The unbundling of cloud data warehouses
Share
More deployment options
I was listening to the excellent “Data Engineering Podcast” yesterday and the episode was “Surveying The Market Of Database Products” with Tanya Bragin who is the VP of Product ClickHouse. If you haven’t heard this episode or even this podcast, you are really missing out. Tanya does a wonderful job summarizing the state of databases mostly focusing on where the analytical side is going.
One phrase Tanya said a few times in this episode was the “unbundling of cloud data warehouses”. This simply means separating storage from compute which data lakes have provided on day one. What’s changed is more and more use cases are able to be served from an open data lake by numerous engines with features such as ACID transactions, higher performance (ssd caching and indexing) and enterprise-grade security thanks to table formats like Iceberg, Delta Lake and Hudi. (RBAC, ABAC, masking,etc..) This means you aren’t stuck with a single vendor for all of your analytics which includes storage lock-in.
What Tanya was clear to say though was you should start by landing your data in a lake/object store and there will be times when you need to choose another technology to meet certain use cases. Examples of this are OLAP databases and how they have been modified to handle the constant ingestion of data while providing sub-second analytical queries to power applications and real-time ad-hoc queries. Other use cases are high-performance search and industry-specific type solutions. In the diagram below, I attempt to illustrate where things appear to be heading into 2024.
Some points:
- Previously closed architectures like Snowflake, BigQuery, etc.. are starting to get on board and supporting external customer storage.

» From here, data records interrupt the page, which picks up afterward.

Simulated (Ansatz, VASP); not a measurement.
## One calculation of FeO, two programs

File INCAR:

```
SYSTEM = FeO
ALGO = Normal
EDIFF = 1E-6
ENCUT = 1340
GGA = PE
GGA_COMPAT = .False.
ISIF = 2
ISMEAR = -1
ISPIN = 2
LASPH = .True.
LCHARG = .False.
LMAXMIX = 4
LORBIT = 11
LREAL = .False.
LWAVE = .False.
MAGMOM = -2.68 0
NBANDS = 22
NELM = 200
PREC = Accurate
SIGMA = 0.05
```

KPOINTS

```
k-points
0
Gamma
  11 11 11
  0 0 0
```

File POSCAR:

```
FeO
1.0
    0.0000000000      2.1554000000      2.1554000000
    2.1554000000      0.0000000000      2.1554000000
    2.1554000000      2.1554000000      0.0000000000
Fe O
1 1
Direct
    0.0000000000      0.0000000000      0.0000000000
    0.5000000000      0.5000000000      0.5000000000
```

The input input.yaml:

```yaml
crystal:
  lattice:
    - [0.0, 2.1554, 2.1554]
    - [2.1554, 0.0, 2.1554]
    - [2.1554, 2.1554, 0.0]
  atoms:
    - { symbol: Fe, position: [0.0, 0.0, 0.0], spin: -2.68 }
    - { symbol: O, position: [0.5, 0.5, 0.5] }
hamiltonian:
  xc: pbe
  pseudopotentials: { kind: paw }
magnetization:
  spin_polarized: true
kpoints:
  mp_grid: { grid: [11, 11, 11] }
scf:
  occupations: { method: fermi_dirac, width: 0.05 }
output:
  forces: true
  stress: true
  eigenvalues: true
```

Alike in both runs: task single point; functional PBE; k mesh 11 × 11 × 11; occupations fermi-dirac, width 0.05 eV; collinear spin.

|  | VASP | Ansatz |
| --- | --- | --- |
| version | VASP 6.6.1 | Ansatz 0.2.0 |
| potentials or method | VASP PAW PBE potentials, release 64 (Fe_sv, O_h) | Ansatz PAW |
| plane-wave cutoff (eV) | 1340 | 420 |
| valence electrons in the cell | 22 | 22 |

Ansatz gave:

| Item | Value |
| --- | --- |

- Data sources can be batch or real-time with more and more systems hooking right into the source systems directly to basically “mirror” their data into lake storage.
- In addition to OLAP, we have other technologies such as search and purpose-built applications like Data Dog,etc..
- There are many other lake engines but they need to support the table formats I listed above in order to be considered supporting an “open” architecture
- One gotcha is who is going to “own” your table metadata. I outlined this in a recent post which can be found here. This can be considered lock-in as well. We’ll call it “metadata lock-in”…
To sum it up, 2024 is going to be an exciting time for companies that can finally take advantage of and build more open analytical environments without the fear of lock-in. If you get some time, I highly recommend the Data Engineering Podcast and especially this episode. Tanya is wealth of information and knowledge on database technologies and I agree with her assessment of the future of database engines.
And remember..data lakes aren’t any risk to your company…just silliness.